It is that time of year again when I reconsecrate myself to Jesus through Mary by St. Louis Marie de Montfort. It is no secret that I love the Rosary. As much as I love the Rosary, I admit I do not pray it as often as I ought. I still feel the tender love of Our Mother, however, and she calls to me constantly. She does desire ardently that I listen to her Son. I also admit that knowing she loves me fills me with a good sort of confidence. I love a mother who will not relent! It is my prayer that she never stops pestering me to keep chasing after the Lord.
I was given a thick volume for consecration from a friend last year, but this year I will be using the very thin preparation book. My reasoning is quite simple: since I reconsecrate on May 31 and our belongings will all be on their way to HI by May 22, and, I have a few other volumes of prayer books going to be on my person . . . another one that I will only need a few days after we pack out, seemed a bit much. I mean, my upper body strength makes me no Samson, right? Right. It's been a painful decision, that. Trying to figure out which books to bring with me on the plane and to delight in to the end or over and over again until our household goods arrive us in Oahu by end of July. It is a very long time to go without all my beloved books. I reference so many of them so often. However, it is also good to break from it all. What books will be with me? The thin consecration book, The Fire Within (I'm taking this very slowly), and In Conversation With God. I will be keeping the rosary given me by Fr. Ron S, which was given him by Pope John Paul II, close to my heart, praying it daily again. I will also continue to pray the Divine Mercy Chaplet daily upon this same rosary.
Many of my days now will be about continuing (in a much more concerted effort!) sifting through all our "stuff" and figuring out what to keep, give away, and or throw away. It's daunting, but a blessing. It is so very freeing and, in a sense, a very good spiritual exercise as well. Detaching from things.

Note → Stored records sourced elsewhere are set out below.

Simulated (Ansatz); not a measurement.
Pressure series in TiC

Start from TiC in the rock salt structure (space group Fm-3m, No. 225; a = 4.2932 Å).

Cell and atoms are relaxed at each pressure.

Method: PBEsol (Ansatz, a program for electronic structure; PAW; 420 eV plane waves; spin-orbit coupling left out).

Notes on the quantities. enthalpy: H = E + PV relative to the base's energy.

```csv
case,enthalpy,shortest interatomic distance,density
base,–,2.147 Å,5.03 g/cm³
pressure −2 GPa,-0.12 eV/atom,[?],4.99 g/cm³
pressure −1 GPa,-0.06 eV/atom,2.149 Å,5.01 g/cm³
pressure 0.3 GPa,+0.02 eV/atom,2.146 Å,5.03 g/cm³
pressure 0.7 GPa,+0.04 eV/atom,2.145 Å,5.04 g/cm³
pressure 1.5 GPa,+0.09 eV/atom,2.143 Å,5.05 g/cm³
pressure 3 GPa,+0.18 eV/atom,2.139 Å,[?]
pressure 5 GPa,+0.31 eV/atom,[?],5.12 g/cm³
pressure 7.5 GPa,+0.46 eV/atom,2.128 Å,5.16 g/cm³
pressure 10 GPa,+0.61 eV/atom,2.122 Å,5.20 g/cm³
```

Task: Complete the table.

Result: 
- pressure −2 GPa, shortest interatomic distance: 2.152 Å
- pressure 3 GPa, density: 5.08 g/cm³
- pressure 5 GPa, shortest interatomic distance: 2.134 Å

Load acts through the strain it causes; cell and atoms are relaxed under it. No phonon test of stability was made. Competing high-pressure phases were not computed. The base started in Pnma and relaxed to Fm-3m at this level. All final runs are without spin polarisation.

There is the upcoming trip to this lovely place as well. In a few short days I will not only be blessed by the splendor of this shrine, but by the beauty of the women who I am traveling with. When I think upon these things, coupling with it the mystery and depth of God having blessed me with Chief and our three kids: Wow! God has really outdone Himself in generosity to me! If only I could love Him like that. I mean, I think I do and I want to . . . but am I? Can I? It is a sincere desire.

I pray the Lord watch over my companions and me as we travel to and from Stockbridge, MA. I also pray our families stay safe. And, of course, because I am uber selfish on this matter: the weather to be nice - at a bare minimum: no rain, please! I am already salivating just thinking about the contemplative walk(s) I'll enjoy here. Lord, I can't wait!